CUTS International Ghana, a research and advocacy policy think tank, has proposed to government to remove the special petroleum tax to lessen the impact of the exchange rate vulnerabilities on consumers.
The organization expressed concern about the persistent increases in petroleum products prices, adding that, the removal of the tax would reduce the effect on rising cost of transportation of goods and services.
Mr Appiah Kusi Adomako, the Country Director of CUTS International, Ghana, made the proposal in Accra at a press briefing on their inputs into government budget statement and economic policy for 2019.
As part of effort to mobilise revenue, the organization urged government to enhance tax effort by clamping down on tax exemption and deductions and renegotiate tax treaties to allow higher withholding taxes, capital gains taxes and taxes on individual.
“We are proposing to government to make tax collection more progressive by increasing the proportion of taxes coming from personal and corporate income tax and automate all toll roads and give incentives to cars that make pre-payment using electronic pass,” he added.
Mr Adomako urged the Metropolitan, Municipal and District Assemblies to maximise efforts in raising revenue from property rate and have the same spent on three key sectors -education, health and sanitation.
The organisation proposed that the Ghana Revenue Authority should develop an online platform that would require all companies paying their employees’ salaries upload it unto their system for validation.
He explained that the validation would allow people working in multiple places to pay the correct tax rate instead of only paying 7.5 per cent withholding tax on their remaining jobs.
Touching on tax exemptions, Mr Adomako said the exemption for multinationals should be tied to how the operations of the firms would lead to the attainment of the Sustainable Development Goals.
“Tax exemptions should be given to multinational firms in a sector where there are existing local players to ensure competition and level playing field. The exemptions must also be linked to sustainable job creation”.

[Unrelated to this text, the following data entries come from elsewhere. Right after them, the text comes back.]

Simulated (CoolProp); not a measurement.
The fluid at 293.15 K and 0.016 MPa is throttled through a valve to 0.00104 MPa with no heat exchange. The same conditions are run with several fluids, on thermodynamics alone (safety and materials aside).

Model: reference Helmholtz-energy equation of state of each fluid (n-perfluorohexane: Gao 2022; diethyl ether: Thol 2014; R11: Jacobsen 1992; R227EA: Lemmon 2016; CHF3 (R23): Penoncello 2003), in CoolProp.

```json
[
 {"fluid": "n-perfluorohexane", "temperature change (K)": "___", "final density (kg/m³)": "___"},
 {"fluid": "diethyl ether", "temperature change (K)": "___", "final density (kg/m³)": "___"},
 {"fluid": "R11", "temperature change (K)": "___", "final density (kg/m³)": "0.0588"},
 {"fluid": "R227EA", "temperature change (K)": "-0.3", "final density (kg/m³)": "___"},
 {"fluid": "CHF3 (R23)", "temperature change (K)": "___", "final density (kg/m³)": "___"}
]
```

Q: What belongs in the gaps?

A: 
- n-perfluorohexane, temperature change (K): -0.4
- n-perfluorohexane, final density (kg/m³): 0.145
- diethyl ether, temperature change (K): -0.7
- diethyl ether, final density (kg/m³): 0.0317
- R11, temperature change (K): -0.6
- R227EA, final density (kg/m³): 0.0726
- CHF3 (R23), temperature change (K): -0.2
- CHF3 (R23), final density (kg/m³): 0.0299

Mr Adomako called for the ban on sitting allowance in the public sector and be reserved to those who are not on government payroll like the assembly members to prevent revenue leakages in the system.
Focusing on job creation, the Country Director suggested a centralised recruitment portal for employment into the public sector to ensure that public service gets the best of talents for effective service delivery.
The organisation urged government to develop the Technical and Vocational Education Training institutions to enable foreign companies to source some of their car parts from the Ghanaian market.